2.8. Feature Selection

Feature selection aims at selecting a subset of covariates that are most relevant to the response. When the number of features is large, feature selection can help mitigate computational burden and avoid overfitting. Moreover, reducing the number of modeling features is also beneficial for enhancing model interpretability.

PIML has four built-in feature selection strategies. For demonstration purposes, we run the following example codes to initialize a PiML experiment for the BikeSharing dataset. Note that feature selection is based on training data, and hence the exp.data_prepare function should be executed before running exp.feature_select.

Warning

In all four strategies, we do not distinguish numerical features and categorical features. This treatment is not rigorous, especially for Pearson correlation, distance correlation, and rcit tests.

2.8.1. Correlations

Pearson correlation is a measure of the linear relationship between two continuous variables. Mathematically, the correlation coefficient of \(X\) and \(Y\) can be calculated in the following way.

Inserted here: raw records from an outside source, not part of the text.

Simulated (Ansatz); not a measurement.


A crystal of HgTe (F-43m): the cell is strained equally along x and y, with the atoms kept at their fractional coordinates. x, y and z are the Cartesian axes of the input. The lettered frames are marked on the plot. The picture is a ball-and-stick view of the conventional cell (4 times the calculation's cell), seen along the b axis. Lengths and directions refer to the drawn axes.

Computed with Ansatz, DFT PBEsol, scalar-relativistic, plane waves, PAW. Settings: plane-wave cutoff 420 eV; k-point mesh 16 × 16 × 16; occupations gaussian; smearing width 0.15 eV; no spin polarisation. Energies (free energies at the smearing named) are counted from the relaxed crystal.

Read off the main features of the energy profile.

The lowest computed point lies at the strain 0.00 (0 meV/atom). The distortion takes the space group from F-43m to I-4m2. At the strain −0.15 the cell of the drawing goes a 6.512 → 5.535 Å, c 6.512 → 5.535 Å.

\[\begin{align} \rho_{X Y}=\frac{\sum_{i=1}^n\left(X_i-\bar{X}\right)\left(Y_i-\bar{Y}\right)} {\sqrt{\sum_{i=1}^n\left(X_i-\bar{X}\right)^2} \sqrt{\sum_{i=1}^n\left(Y_i-\bar{Y}\right)^2}} \end{align}\]

The value of \(\rho_{X Y}\) ranges from -1 to 1, where the sign denotes the direction of the relationship, and the magnitude represents the correlation strength. The corresponding feature selection strategy is straightforward:

  • Calculate the Pearson correlation coefficient between each covariate and the response.

  • Select features with \(|\rho_{X Y}|\) greater than a user-specified threshold.

These two steps are wrapped up and can be called in a single-line command in PiML, as follows,

exp.feature_select(method="cor", corr_algorithm="pearson", threshold=0.1, figsize=(5, 4))
../../_images/sphx_glr_plot_5_feature_select_001.png

where “cor” is the keyword of the correlation strategy, “pearson” specifies the Pearson correlation, and 0.1 is the user-defined threshold. The output results include:

  • The upper-left figure shows the top 10 most important features, where the blue and orange bars denote the positive and negative correlations, respectively.

  • The upper-right table contains the correlation coefficients of all features.

  • The bottom line text highlights the selected features.

Pearson correlation is easy to compute and interpret. However, it cannot measure non-linear relationships, so its usage is limited. One can use the following three methods when dealing with more complex data relationships.

Spearman correlation is defined as the Pearson correlation between the ranks of the variables, which can be calculated as follows,

\[\begin{align} r_{s}=\rho_{\mathrm{R}(X), \mathrm{R}(Y)}= 1-\frac{6 \sum d_i^2}{n\left(n^2-1\right)} \end{align}\]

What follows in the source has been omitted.